To combat drunken driving, a penalizing ``stick'' is often used: jail, fines, revoking one's license, jacking up insurance rates. Now -- for the first time -- a major auto insurance company is using a ``carrot'' to encourage sober driving.
The Sentry Insurance Company will reward people who don't drive while intoxicated with a cash refund: half of their total auto insurance premium.
``Good drivers who use alcohol responsibly or not at all should benefit from their stand,'' said Sentry chairman Larry Ballard in an interview here.
Robert Hunter of the National Insurance Consumer Organization (NICO) agrees: ``The insurance industry has done too little to give incentives for safety. This is certainly a welcome step.''
To get the Sentry refund, motorists must have a claim-free record for five years after signing up for the policy. On the sixth year, policyholders will be sent a check for half of their first year's premium. They will get a similar check for each year of claim-free driving thereafter.
For example, if a driver pays a $500 premium for 1986, he may get $250 back in 1991. If in 1987 his premium goes to $550, then in 1992 he may get $275 back -- as long as Sentry doesn't have to pay out a claim for an accident (alcohol-related or not).
There is a stick that goes with the carrot. The ``Payback'' policy requires drivers to sign an agreement that if they are involved in an accident while legally intoxicated, they forfeit their collision and uninsured-motorist coverage. In other words, the driver pays for any damage to his vehicle and for damages beyond the minimum provided for motorists without insurance.
To qualify, motorists must be 25 years old, have a clean driving record for the past three years, and drive a car that's less than 10 years old.

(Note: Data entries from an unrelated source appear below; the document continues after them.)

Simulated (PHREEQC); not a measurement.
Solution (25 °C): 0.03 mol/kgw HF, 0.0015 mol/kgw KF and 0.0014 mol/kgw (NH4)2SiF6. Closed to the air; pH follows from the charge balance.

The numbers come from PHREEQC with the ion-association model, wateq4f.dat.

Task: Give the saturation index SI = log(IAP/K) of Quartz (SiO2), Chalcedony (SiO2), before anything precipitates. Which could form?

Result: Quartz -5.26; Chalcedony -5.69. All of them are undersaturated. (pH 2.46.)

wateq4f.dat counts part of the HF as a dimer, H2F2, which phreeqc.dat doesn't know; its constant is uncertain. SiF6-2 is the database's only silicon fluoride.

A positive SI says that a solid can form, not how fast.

The policy is now available only in Wisconsin, where Sentry is based. In the next few weeks, it plans to file for approval from state insurance commissions in Illinois, Ohio, Missouri, Indiana, and Georgia. It has not yet made plans to file in the larger ``no fault'' insurance states such as New York, New Jersey, Massachusetts, and Michigan.
``We're taking this on a state-by-state basis,'' says Robert Fischer, a Sentry vice-president.
``The big question is, `Will other companies follow?' '' notes Harvey Seymour of the Insurance Information Institute (III), an industry trade group.
Several big auto insurance companies contacted say they will be watching closely. ``This is something completely new. It will be interesting to see if it works,'' comments Robert Sasser of State Farm Insurance, the largest auto insurer in the United States.
Mr. Sasser notes that the first portion of the Sentry plan is a variation on the ``accident free'' discount plan that most insurers offer. For instance, State Farm offers a 5 percent discount off the premium for drivers who would qualify for the Sentry policy. ``You don't have to wait five years for this,'' Sasser says.
Mr. Hunter at NICO adds: ``I wouldn't buy without shopping around first.'' If another company offers lower rates, drivers may be able to save more than at Sentry. ``And this [Sentry policy] locks you in with the company if you want to get your premium back,'' says NICO.
With sales of $1.4 billion in 1985, the Stevens Point, Wis., firm ranks among the top 50 property and casualty insurance companies in the US, according to the III.
The change should add to Sentry's bottom line, attracting drivers with no recent accidents, and reinforce a commitment not to drive while intoxicated. Mr. Ballard, Sentry's chairman, says: ``Our hope is to get high-quality risks in abundant numbers.''
After five years, the company expects 30 to 40 percent of the Payback policyholders to get the refund.
The policy was premi`ered in Wisconsin because the insurance company is based there, but the state also has a higher level of admitted drunken driving than the national average, according to a Louis Harris & Associates poll conducted in March.
Almost 4 out of 10 Wisconsin residents say they drive after drinking. Nationally, the average is less than 3 out of 10. Only 20 percent of those polled in Wisconsin claim total abstinence, compared with a national average of 33 percent.
The III estimates that alcohol-related accidents cost $24 billion annually. A 1981 study in New York showed that 50 percent of all auto insurance claims go for losses from alcohol-related accidents. Of some 44,000 motor vehicle fatalities last year, about 24,000 were alcohol related.